2023-11-08 07:20:32 ET
Summary
- Blue Owl Capital runs a unique fee centric model, which gives it a number of competitive advantages.
- During the most recent earnings call, management has admitted that they may not hit their target of $1 per share dividend by 2025.
- I present the implications and my (realistic) expectations for the stock.
Dear readers,
Blue Owl Capital (OWL) is one of my larger holdings and a company I've written about quite extensively, most recently here . It's not often that you get to a buy a company with 20% growth prospects and an already high dividend of 5%+ and at a very reasonable valuation of 15x earnings. This trifecta led me to accumulate a very significant position just above $10 per share.
Given the size of the position OWL has been one of the most rewarding stocks for me this year with a RoR of about 30% to date. Still, I continue to believe that there's substantial upside on the table here and OWL remains one of the best positioned asset managers in the current high interest rate environment, along with my second favorite pick Apollo Global Management (APO).
Recall that OWL operates in three segments - private credit ($80 Billion in AUM), strategic capital ($50 Billion in AUM) and real estate ($26 Billion in AUM).

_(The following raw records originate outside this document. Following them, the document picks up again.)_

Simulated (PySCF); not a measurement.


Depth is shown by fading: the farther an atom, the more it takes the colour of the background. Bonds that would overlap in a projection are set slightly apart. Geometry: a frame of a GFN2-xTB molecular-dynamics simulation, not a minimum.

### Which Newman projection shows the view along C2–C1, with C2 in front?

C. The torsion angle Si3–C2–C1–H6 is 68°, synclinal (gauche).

Blackstone's (BX) recent earnings have showed quite clearly that private credit and insurance are the best performing sectors today. Private credit benefits from a high interest rate environment and a tight lending market because as borrowers have a harder time getting financing from banks, they turn to asset managers instead. OWL's private credit segment as well as strategic capital, which looks to invest in companies through a combination of debt and equity, is very likely to benefit from growth of the sector. On top of this, the real estate segment owns arguably one of the best net lease portfolios in the country, Warren Buffet's favorite - the former STORE Capital portfolio.
Recent Results
The company has released their Q3 2023 earnings recently. Earnings per share came in as expected at $0.16 per share with distributable earnings a cent higher at $0.17 per share. These results very driven by decent QoQ Fee-bearing AUM growth of 3.6%. As a result, Fee-related earnings (FRE) have increased by a similar amount and reached $412 Million.
I also want to point out that OWL has maintained their 60% margin and their 1.5% average fee, which is about 50% above the industry standard and a key advantage that the company enjoys. The reason for their ability to charge a higher fee is the unique nature of their private credit products.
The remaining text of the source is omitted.